Monday, February 1, 2016

R12 concurrent manager troubleshooting

Concurrent manages may not work properly due to different reasons.  To check if any concurrent jobs are running, run script afcmrrq.sql at $FND_TOP/sql. See Doc ID 2089560.6 (How To Tell If Concurrent Managers For A Particular SID Are Running) for other scripts.

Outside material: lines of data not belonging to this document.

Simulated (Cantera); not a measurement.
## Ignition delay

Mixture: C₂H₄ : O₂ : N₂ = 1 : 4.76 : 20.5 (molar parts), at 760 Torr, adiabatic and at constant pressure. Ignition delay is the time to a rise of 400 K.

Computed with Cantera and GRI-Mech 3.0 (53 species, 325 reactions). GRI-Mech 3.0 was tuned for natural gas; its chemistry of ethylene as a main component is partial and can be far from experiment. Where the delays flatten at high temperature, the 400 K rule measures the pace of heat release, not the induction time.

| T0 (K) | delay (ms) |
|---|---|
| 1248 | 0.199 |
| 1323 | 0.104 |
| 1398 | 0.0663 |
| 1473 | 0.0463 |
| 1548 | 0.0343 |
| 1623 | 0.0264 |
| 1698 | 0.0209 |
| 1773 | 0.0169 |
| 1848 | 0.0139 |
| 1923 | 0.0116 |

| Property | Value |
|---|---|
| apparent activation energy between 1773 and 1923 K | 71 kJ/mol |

1. After instance refresh or clone, concurrent managers fail to start.
When old (or source) server info is still saved in the database tables, concurrent managers get confused and will not start properly, even after below two lines to clean source info before running adconfig on database server:
$ sqlplus apps/passwd
SQL> @cmclean.sql         ( <= only before R12.2 )
SQL> EXEC FND_CONC_CLONE.SETUP_CLEAN;
SQL> commit;

SQL> select * from fnd_nodes;   (shall have 0 row. But one row after DBA runs adconfig script)
SQL> select unique(node_name) from fnd_concurrent_queues;
SQL> select * from fnd_concurrent_processes;
SQL> select * from fnd_conflicts_domain;

I saw message lines in log files under $APPLCSF/log:
CONC-SM TNS FAIL
Routine AFPEIM encountered an error while starting concurrent manager FNDSCH with library $APPL_TOP/fnd/12.0.0/bin/FNDSCH.

Check that your system has enough resources to start a concurrent manager process. Contact your system ad : 06-DEC-2015 09:58:42

The best fix is to apply patch 18539575 to fix a bug in R12.1 (See Doc ID 1646026.1). After this patch, concurrent services start normally in my refreshed instances.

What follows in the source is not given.